William DeHart Hubbard was the epitome of the unsung hero. Only a close inspection of the record books reveal the remarkable accomplishments of a true historical figure.
At the 1924 Olympics in Paris, Hubbard became the first African American to win a gold medal in an individual event when he won the long jump, notching a leap of 24 feet, 5.5 inches on his sixth and final attempt. That international stage was only part of his legacy.
A standout athlete and student at Walnut Hills High School in Cincinnati, Hubbard had to withstand the racism of the day, but did secure admission to the University of Michigan. The Wolverines benefited as he went on to become a three-time NCAA champion and seven-time Big 10 champion in track and field.
In 1925, Hubbard set the world long jump record with a leap of 25 feet, 10.75 inches. A year later, he tied the world record in the 100-yard dash at 9.6 seconds.
In perspective, Hubbard’s little-known status can be summed up in his Big 10 record of 25 feet, 3.5 inches set in 1925. It stood until heralded Jesse Owens broke it in 1935. The men would become friends years later when Hubbard left Cincinnati for Cleveland in 1942 to work for the Federal Housing Authority until retirement in 1969.
In 1948, Hubbard told The Plain Dealer of his Paris gold medal. “I was determined to become the first of my race to be an Olympic champion and I was just as determined to break the world (long jump) record,” said Hubbard.
Hubbard was named to the National Track Hall of Fame in 1957 and was posthumously selected in the second class of the University of Michigan Hall of Honor in 1979.
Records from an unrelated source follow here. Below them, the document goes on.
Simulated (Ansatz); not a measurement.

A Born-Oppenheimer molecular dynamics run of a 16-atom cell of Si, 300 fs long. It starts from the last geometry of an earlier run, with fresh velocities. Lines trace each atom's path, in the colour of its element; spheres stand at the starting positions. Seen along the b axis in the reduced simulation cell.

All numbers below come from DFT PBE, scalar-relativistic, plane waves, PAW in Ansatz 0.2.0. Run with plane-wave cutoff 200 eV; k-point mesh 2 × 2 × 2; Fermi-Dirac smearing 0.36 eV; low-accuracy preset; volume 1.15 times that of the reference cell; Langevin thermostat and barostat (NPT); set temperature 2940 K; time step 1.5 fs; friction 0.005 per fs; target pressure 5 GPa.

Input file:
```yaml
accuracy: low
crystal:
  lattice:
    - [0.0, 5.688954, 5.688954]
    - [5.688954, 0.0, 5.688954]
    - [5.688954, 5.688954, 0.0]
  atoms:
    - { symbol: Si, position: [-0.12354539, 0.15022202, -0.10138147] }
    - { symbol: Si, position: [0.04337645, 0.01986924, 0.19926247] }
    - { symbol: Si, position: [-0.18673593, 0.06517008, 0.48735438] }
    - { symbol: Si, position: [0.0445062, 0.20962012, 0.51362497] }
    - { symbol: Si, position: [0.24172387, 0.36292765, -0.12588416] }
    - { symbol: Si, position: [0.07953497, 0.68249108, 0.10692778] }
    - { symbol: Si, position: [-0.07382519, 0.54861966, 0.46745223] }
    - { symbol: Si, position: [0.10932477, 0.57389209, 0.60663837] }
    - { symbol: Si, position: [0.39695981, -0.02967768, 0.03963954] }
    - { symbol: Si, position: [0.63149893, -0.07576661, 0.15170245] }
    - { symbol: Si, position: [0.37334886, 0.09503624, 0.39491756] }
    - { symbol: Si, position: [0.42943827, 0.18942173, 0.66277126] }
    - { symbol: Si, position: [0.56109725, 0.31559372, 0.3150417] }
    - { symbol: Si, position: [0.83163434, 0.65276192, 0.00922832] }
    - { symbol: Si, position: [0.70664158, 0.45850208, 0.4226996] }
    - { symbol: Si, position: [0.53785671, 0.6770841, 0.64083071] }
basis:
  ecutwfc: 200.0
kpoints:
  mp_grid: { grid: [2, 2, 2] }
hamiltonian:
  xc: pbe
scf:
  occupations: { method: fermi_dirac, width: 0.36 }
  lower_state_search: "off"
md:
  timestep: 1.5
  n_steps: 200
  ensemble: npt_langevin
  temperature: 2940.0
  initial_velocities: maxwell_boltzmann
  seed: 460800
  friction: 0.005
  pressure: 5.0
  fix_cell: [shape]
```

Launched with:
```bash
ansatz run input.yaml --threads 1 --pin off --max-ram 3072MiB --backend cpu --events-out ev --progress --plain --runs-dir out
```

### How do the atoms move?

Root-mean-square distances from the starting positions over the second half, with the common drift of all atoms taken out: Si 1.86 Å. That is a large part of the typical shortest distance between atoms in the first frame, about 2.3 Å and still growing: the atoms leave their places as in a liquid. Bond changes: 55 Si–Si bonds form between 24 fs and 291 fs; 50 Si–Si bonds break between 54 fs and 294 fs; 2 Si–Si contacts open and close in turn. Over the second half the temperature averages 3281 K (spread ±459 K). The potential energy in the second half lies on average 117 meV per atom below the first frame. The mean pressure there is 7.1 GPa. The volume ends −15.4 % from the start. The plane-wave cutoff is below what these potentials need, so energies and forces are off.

“He was not a boisterous person,” said friend and gold medalist Harrison Dillard of Cleveland. “There was a sense of gentleman about him.”
A longtime bowler, Hubbard was president of the National Bowling Association in the 1950s and was a founder of the baseball Cincinnati Tigers of the Negro American League.
Hubbard died in Cleveland at age 72 on June 23, 1976. The William DeHart Hubbard Scholarship Fund was established in 2010 through the University of Michigan.